Welcome to my blog. Please feel free to leave a comment. I assure you I always read and appreciate everything you have to say. Unfortunately, thanks to Blogger being, well . . . Blogger, I can not respond to comments nor leave any on your blogs. They simply disappear into the ether. Occasionally I will remember to respond in the next blog post I put up, but usually these good intentions slip my mind. So if you want to ask a question or get a response to any comments you may have please leave an email address or other contact method in your comment and I will get back to you.

I have also added a separate page to the blog for the Tower of Magic with a brief summary of all the rooms of the ToM in the one spot. The link is just below this and above the main body of the blog, or you can just click here.

Wednesday, December 31, 2014

2014 In Review Part Three - Including Box House Finished

 After finishing the Observatory I returned to 48th scale and completed the second kit I purchased from Petite Properties, the "Old Rectory".
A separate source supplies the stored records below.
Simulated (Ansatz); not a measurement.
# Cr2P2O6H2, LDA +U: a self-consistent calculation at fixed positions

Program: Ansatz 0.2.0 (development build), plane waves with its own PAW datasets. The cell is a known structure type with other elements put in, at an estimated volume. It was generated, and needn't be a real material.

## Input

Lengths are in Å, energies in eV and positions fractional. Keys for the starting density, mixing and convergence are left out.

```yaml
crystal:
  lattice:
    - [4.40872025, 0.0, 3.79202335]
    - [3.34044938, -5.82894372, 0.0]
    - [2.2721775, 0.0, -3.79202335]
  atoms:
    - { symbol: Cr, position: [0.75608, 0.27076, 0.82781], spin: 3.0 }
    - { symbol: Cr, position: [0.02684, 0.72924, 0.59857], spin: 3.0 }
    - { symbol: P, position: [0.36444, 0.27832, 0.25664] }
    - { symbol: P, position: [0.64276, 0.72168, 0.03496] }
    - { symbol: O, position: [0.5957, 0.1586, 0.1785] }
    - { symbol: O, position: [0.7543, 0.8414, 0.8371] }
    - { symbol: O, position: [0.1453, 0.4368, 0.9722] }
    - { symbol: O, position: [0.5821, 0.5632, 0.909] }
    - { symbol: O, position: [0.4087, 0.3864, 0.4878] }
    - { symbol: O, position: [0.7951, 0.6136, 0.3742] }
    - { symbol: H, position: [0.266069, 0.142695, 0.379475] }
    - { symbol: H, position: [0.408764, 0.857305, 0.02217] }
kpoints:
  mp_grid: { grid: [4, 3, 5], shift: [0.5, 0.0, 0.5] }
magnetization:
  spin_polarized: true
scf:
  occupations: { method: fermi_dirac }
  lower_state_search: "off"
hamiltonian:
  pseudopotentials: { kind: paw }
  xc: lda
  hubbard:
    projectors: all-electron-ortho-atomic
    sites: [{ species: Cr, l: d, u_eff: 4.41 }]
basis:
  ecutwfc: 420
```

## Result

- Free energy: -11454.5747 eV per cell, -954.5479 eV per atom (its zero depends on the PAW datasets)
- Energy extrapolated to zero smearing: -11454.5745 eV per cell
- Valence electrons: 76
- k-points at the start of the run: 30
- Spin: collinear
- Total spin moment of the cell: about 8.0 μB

As the size of 48th scale is so small I feel I can get away with 'faking' things in a way I would never consider doing in 12th scale.  All the 'wood' panelling through the house is from images of printable wood panels found on the internet.  The "Tudor Freize" around the top of the walls in the hall is from a design by Jackson's Miniatures which I scanned and reduced in size.

The fire surrounds are also largely printed out images.  Some of the furniture in the house is from kits by Petite Properties, but much is made from balsa wood.

There are still two things I dislike about this scale though - the availability (or lack thereof) of DIY parts and accessories as well as the lack of cheap, pose-able people.  O scale railway people are the right size, but try and find a model railway person dressed in anything earlier than Victorian fashion and even 1800's fashions are hard to find.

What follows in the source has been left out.